Each of our three days in Xi’an was better than the last. Then again, when you start off with a cold rainy day, one of us with a cold, a budget-negotiation crisis over a new tube of fancy face cream, and a 45 minute search for a restaurant that we ultimately decided has been torn down, it’s not hard to improve.

Xi’an is best known as the home of the Terracotta Warriors, the army of thousands of sculpted-clay soldiers buried along with a Qin-dynasty emperor to protect him in the after life. As with many Chinese ancient sights, there was some initial ambiguity as to what was original and what was a recreation, but we eventually figured out that archeologists have spent the last 35 years digging up shards of the wrecked statues, each of which is a totally unique person, and meticulously gluing them back together piece by piece. Only a fraction of the multi-acre site has been excavated, and it still is a awesome site.

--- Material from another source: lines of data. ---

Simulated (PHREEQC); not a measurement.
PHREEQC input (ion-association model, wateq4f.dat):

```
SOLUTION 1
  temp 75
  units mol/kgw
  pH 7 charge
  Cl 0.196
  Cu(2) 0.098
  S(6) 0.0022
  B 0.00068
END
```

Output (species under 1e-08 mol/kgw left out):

True to our character, Eliza and I very much enjoyed the history and scenery of Xi’an, but what really had us enamored with the city was the food. Day one’s dinner search was a bust, but we have embraced APT’s (my former employer) motto that “if you’re not failing, you’re not trying hard enough,” when it comes to our culinary adventures.

Xi’an is the eastern terminus of the Silk Road, and its cuisine is influenced greatly by the Muslim traders who settled there. The Muslim quarter’s narrow alleyways are packed with small restaurants, nut and dried-fruit vendors, and plenty of touristy souvenir shops. We ate dinner in the Muslim quarter Friday night, and we owe the success of the meal to Eliza’s masterful matching of menu items to the must-haves listed in our Lonely Planet guide book.

Xi’an’s signature dish is yangrou paomo, a rich lamb broth soaked up by pea-sized bits of a dense local bread and topped with cellophane noodles and slices of lamb. The tiny chewy bits of broth-soaked bread pushed our chopstick skills to the limit, but was well worth the challenge. Paired with the slippery noodles and flakey, tender, and beyond-delicious lamb slices, the experience was at the same time an exotic adventure and a comforting reminder of home: brisket and matzah ball soup.

Also on the menu were spicy cumin lamb kebabs, braised lamb feet, mistakenly-ordered but surprisingly delicious fried rice (our first fried rice of China, strangely enough) and local Hans beer. The kebabs were served Churrascuria-style, a great way to explore new foods with minimal language skills.

We followed up the meal with fresh-squeezed pomegranate juice from a street stall, which put POM to shame. The fruit stalls sell a pretty wide variety of familiar fruits, but the overwhelming number of persimmons and pomegranates available was a reminder of the seasonality of produce that you barely see in the US.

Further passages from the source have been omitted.